This is what to make when your tomatoes are so good they barely need anything — but you still want it to feel a little fancy. Paper-thin heirloom tomatoes, a drizzle of good olive oil, fried salty capers, and generous shavings of pecorino. It’s the ultimate summer starter: light, salty, and so pretty on the plate.
Prep the tomatoes: Using a very sharp knife or mandoline, slice the tomatoes into paper-thin rounds. Arrange them, slightly overlapping, on a large serving platter.
Fry the capers: Heat 2 tablespoons olive oil in a small skillet over medium-high. When hot, add the capers and fry for about 2–3 minutes until crispy and just starting to burst. Remove with a slotted spoon and drain on paper towels.

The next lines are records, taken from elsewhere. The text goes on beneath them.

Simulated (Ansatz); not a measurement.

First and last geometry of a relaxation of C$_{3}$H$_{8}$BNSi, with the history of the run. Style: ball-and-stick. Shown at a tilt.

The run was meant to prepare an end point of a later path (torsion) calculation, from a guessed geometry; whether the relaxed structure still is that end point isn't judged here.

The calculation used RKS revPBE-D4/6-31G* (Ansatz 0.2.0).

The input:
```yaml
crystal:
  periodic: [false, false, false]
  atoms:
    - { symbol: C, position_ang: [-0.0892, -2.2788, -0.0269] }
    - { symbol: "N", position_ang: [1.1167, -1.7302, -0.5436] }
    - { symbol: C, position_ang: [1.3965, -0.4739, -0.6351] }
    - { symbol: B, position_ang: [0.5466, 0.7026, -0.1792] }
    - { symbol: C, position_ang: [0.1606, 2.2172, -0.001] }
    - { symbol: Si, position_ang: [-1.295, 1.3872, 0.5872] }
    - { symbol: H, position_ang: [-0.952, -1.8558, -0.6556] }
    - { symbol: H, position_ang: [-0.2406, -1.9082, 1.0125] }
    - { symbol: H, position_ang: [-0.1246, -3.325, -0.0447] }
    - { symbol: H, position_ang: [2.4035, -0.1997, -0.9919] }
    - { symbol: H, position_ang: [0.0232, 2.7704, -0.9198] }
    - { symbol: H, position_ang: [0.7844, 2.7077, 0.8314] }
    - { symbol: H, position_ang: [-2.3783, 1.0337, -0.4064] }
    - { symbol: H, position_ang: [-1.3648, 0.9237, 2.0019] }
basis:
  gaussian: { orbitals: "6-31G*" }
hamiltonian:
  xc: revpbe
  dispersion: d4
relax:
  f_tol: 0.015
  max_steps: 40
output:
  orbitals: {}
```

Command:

Assemble: Drizzle the tomatoes with the remaining olive oil and season lightly with flaky salt and plenty of black pepper. Scatter the crispy capers over the top, then use a vegetable peeler to shave curls of pecorino generously over everything.
Garnish and serve: Top with a few basil leaves or microgreens if you like. Serve immediately at room temperature.
Notes
Use a mix of colorful heirloom tomatoes for the prettiest presentation.
If you don’t have pecorino, shaved parmesan works beautifully too.